The recent hike directed by the Nigerian Electricity Regulatory Commission (NERC), increasing electricity tariffs from a maximum of N68 to an exorbitant N225 per kilowatt hour, lacks any justifiable explanation. This means that the Nigerian working people will now need to pay more for a service that remains largely inaccessible.

Regrettably, NERC’s latest ploy introduces a divisive tactic: promoting the categorisation of customers into bands. This ploy is designed to facilitate incremental hikes as consumers are coerced from one band to another; it is a ploy for extending and expanding the cycle of exploitation.

We of the Movement for a Socialist Alternative (MSA) vehemently condemn this deceptive plot arranged by the Tinubu regime to further impoverish the people. The regime’s persistent adherence to neoliberal policies advocated by imperialist agents like the IMF and World Bank represents a significant threat to the livelihoods of the working masses. This resolute commitment highlights the regime’s prioritisation of elite interests at the expense of ordinary Nigerians.

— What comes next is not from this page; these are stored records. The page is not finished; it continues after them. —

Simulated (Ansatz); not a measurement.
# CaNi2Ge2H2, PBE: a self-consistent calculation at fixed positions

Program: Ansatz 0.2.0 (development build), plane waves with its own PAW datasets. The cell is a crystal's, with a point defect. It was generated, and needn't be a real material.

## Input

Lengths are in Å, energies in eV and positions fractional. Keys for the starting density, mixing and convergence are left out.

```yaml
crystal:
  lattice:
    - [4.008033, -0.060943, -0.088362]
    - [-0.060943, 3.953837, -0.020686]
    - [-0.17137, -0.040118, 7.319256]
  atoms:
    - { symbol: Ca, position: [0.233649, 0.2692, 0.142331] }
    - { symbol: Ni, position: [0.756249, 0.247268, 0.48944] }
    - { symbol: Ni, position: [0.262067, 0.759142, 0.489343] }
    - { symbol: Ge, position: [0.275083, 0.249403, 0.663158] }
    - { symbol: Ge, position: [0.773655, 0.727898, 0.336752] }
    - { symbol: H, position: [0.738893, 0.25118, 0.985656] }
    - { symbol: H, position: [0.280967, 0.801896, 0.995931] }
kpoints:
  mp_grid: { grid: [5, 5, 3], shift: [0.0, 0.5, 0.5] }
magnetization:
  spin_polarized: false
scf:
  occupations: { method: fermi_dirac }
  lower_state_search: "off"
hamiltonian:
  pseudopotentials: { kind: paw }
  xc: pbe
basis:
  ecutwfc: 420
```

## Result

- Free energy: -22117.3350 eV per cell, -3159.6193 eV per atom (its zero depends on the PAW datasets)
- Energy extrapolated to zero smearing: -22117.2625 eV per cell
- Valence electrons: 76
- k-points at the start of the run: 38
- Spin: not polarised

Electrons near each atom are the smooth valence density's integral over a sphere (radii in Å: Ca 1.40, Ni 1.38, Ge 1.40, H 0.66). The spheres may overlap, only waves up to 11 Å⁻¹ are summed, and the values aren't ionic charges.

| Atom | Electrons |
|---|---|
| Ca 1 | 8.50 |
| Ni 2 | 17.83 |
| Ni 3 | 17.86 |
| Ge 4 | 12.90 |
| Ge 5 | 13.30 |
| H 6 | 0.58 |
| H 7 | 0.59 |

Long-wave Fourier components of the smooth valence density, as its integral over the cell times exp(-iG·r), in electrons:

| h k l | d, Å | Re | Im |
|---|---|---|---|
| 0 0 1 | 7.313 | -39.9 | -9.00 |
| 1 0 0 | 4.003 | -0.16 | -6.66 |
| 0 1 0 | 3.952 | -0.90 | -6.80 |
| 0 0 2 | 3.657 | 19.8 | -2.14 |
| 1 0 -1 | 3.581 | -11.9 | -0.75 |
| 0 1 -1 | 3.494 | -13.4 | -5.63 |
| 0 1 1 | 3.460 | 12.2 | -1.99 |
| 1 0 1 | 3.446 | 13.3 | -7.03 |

The NERC which ought to function as a regularity body has now show its true colour and function to be an organ of endorsement of the exploitation of the people via tariff hikes. Despite the lack of improvement in the electricity supply, the government never fails to announce a review of tariffs every six months. Recall in 2022, the Chairman of NERC, Mr Sanusi Garba, was quoted saying, It is very clear on our website that every six months we will adjust rates to take care of the foreign exchange component of cost and also inflation (, however, while the agency has not failed to review tariff upward, improving the supply of electricity has been a mirage for many years.

Despite privatisation, Government keeps budgeting Huge sums But no Improvement.

The Power sector, despite privatisation, has continued to receive huge budgetary allocations every year; for instance, in this year’s budget, 2024, the federal government allocated N344 billion to the power sector, which is an increase of 43.9 per cent when compared with the previous year (which is N239 billion). Notwithstanding, the country has witnessed poor or no power supply for the majority of areas in 2024. With the current state of power, there is hardly any community that can boast of regular around the clock electricity supply. The Band A proposal of 20 hours supply as propagated by the Tinubu regime, is nothing new, it is nothing but a another version of shade loading. This time to guinea-pig of some few neigbourhood by supplying them 20 hours of electricity as basis to justify this unwarranted increase.

Continuous National Grid Collapse amid Tariff Hike

The collapse of the national grid has become the story on a monthly basis. One wonders how the power grid keeps collapsing despite the huge budget allocation to this sector and the exorbitant crazy bills the people pay on a monthly basis.

The collapse of the national grid is a situation where the power transmission system experiences a failure, leading to power outages across the country. This situation occurs mainly due to factors such as equipment failure. Moreover, the continuous collapse of the national grid reflects broader systemic failures of capitalism propagated by the government, which include corruption, mismanagement, and a lack of accountability. The recurring nature of these grid failures underscores the government’s neoliberal policies and its inability to learn from past mistakes and implement effective measures to prevent future disruptions.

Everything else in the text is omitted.